Forums › Ask ACCA Tutor Forums › Ask the Tutor ACCA FM Exams › WACC

  • This topic has 3 replies, 3 voices, and was last updated 1 year ago by John Moffat.
Viewing 4 posts - 1 through 4 (of 4 total)
  • Author
    Posts
  • February 28, 2021 at 1:26 pm #612121
    adarsh1997
    Participant
    • Topics: 629
    • Replies: 278
    • ☆☆☆☆

    Hello John,

    A firm has a bank loan with a 10% interest rate. The firm also has in issue 8% preference
    shares trading at nominal value and has estimated that its cost of ordinary shares is 18%. The
    firm has a 30% tax rate.
    What is the weighted average cost of capital if the firm uses a capital structure
    comprising 50% debt and an even split between preference and ordinary shares?
    A 11.50%
    B 10.00%
    C 9.40%
    D 8.05%

    1. The answer is B.
    2. In the answers, for preference shares, 8% was used as the cost of the preference share.
    – How come 8% was used? Isn’t 8% the rate of dividend.

    Thanks

    February 28, 2021 at 3:05 pm #612138
    John Moffat
    Keymaster
    • Topics: 57
    • Replies: 51538
    • ☆☆☆☆☆

    8% is the coupon rate which is the rate of interest on the nominal value.

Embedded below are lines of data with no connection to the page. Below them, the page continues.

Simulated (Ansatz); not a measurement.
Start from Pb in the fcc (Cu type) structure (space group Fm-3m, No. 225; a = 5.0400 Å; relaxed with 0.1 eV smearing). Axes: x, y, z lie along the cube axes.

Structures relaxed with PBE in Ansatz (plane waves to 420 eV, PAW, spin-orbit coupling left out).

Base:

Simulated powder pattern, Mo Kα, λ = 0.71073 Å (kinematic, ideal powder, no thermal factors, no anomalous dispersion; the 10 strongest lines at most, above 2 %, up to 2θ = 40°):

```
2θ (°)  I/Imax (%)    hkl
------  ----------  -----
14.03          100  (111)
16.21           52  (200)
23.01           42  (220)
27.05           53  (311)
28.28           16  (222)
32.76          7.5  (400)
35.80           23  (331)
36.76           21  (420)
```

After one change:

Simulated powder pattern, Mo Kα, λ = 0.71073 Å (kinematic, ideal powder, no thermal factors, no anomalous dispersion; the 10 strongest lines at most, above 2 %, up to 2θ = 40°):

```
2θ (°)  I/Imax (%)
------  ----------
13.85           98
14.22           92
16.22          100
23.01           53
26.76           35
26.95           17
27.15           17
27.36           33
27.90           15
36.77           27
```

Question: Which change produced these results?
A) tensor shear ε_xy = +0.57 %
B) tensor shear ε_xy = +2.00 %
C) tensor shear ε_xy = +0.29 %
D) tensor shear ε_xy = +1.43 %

    The cost of the preference shares is the interest / market value. The question says that the current market value is equal to the nominal value!

    March 10, 2021 at 3:52 pm #614123
    jatingupta@2097
    Participant
    • Topics: 0
    • Replies: 7
    • ☆

    Hello Sir, If we have debt of 10% loan notes 20X9, the Book and Market values of it are $80m and $90m. What will be the book and market value/loan note?

    March 11, 2021 at 7:08 am #614148
    John Moffat
    Keymaster
    • Topics: 57
    • Replies: 51538
    • ☆☆☆☆☆

    In future, please start a new thread when you are asking about a different topic. Your question has nothing directly to do with the WACC.

    You have typed the book value and the market value in your question!!!

    If you are wanting the values for each loan note (which is a strange thing to want), then assuming the nominal/book value of each loan note is $100 (which is normally the case, but does not have to be) then the market value of each loan note is $112.50 (90/80 x $100)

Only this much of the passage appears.